Jackson’s fellow fourth-round pick, North Carolina A&T running back Tarik Cohen, will be in the mix to return kicks — and maybe punts — regularly for the first time since high school. The 5-6 Cohen estimated he had “eight or nine” return touchdowns in high school before playing offense exclusively for the Aggies, an FCS team.
“I want to do it a lot,” Cohen said. “I didn’t get a chance to do it in college. . . . My coach also didn’t want me to get hurt.”
His growth curve, then, figures to be steeper than Jackson’s.

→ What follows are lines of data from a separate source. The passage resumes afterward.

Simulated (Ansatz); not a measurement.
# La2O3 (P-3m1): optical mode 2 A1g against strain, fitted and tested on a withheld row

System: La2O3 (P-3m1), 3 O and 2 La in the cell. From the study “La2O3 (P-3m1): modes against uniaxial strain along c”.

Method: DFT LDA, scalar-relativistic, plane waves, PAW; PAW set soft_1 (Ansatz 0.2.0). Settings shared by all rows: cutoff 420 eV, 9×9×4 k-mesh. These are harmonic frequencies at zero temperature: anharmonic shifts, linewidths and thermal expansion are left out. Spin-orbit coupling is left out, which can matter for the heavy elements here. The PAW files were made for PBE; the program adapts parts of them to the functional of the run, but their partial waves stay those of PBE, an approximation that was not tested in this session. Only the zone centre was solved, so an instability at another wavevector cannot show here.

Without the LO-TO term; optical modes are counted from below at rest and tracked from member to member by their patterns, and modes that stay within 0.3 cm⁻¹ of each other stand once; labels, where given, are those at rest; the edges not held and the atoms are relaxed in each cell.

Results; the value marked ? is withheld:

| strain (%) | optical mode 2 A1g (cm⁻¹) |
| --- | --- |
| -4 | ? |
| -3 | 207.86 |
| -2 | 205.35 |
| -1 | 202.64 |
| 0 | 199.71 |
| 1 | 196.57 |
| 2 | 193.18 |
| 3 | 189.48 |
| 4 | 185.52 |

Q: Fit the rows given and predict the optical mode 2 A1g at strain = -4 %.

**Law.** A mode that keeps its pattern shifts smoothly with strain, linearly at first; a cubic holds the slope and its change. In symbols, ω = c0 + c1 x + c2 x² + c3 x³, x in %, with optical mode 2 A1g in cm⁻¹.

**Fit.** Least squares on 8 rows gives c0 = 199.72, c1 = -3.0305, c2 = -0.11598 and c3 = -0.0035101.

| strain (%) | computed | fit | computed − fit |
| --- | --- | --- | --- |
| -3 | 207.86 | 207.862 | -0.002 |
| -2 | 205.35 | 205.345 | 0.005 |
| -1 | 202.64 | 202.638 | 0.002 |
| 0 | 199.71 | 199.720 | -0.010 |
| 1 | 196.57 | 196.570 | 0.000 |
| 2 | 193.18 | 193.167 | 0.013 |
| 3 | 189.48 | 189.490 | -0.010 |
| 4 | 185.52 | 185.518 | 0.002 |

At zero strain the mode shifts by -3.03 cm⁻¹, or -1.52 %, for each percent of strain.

“So far, so good,” Rodgers said. “It’s a little bit different when there’s 70,000 people in the stands and guys are running full speed at you. You can protect yourself, fair catch and stuff, but that pressure environment, that’s why you have preseason games. That’s why you have practices: to try to put those guys in those environments and try to get those questions answered before it really means something in terms of win-loss record for your football team.”
Cohen won’t be alone. The Bears also have two veterans who’ll compete for the kick-returner job: Deonte Thompson, who had 35 of the Bears’ 42 kickoff returns last year, and former Rams running back Benny Cunningham, whose 2,575 kick-return yards are the fourth-most in the NFL over the last four years.
Rodgers praised Cunningham’s contact balance — his ability to stay up after a hit — and called him a smart, hard worker.
“There’s a lot to like about what he does,” he said.
And a long offseason to figure out who does it best.
“The guys that we’ve added off our team [as rookies], it’ll be a good competition,” Rodgers said. “The most important thing is [to] not define but realize what these guys do well and be able to move toward those returns that lend to their skill set.
“Some guys are downhill, inside returners. Some guys more perimeter, misdirection. Whatever those things are, as camp goes on and things start to sort themselves out, we’ve got to make sure that the rest of our guys can get used to blocking those types of schemes.”